To encourage sparsity, assume each latent variable follows a Laplace distribution:
\[ p_{\text{model}}(h_i) = \frac{\lambda}{2} e^{-\lambda |h_i|} \]
Taking the negative log-likelihood:
\[ \log p_{\text{model}}(h) = \sum_i \left( \lambda |h_i| - \log \frac{\lambda}{2} \right) = \Omega(h) + \text{const} \]
Thus, an L1 sparsity penalty naturally arises as the negative log-probability of a Laplace-distributed latent variable. This shows that sparsity corresponds to a meaningful statistical assumption, not an arbitrary constraint.

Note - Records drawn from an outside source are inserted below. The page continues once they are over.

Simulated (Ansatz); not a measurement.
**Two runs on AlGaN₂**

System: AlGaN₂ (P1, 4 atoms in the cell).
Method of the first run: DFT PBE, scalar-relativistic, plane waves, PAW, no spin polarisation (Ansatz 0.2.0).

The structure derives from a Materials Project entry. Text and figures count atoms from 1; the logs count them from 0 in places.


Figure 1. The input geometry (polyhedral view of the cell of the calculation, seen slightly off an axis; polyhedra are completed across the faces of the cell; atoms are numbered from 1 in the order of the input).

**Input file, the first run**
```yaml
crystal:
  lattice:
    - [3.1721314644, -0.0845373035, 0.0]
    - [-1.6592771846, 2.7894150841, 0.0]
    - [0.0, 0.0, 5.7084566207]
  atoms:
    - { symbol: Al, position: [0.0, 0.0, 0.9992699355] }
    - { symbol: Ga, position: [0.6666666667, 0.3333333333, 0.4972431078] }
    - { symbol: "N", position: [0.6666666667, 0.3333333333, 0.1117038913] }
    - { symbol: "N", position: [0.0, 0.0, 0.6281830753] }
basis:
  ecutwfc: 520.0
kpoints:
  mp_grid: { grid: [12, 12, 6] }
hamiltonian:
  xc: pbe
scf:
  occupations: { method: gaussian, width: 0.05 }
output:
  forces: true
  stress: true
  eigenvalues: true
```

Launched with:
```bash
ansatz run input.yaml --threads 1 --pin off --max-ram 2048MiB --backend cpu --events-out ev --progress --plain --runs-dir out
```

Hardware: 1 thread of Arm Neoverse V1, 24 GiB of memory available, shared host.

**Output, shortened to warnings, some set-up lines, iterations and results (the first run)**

Important caveat: Although this resembles a log-prior, it’s not a true Bayesian prior because it depends on the data through \(h(x)\).
Denoising Autoencoders (DAE)
Denoising autoencoders learn to remove corruption rather than simply copying the input.
Training procedure:
- Sample a clean input x from the data
- Sample a corrupted version \(\tilde{x}\) from corruption distribution \(C(\tilde{x} \mid x)\)
- Train to minimize \(L(x, g(f(\tilde{x})))\)
Corruption process: Typically Gaussian noise
\[ C(\tilde{x}|x) = \mathcal{N}(\mu=x, \Sigma=\sigma^2 I) \]
Learning objective: Estimate the reconstruction distribution
\[ p_{\text{reconstruct}}(x|\tilde{x}) = p_{\text{decoder}}(x|h) \]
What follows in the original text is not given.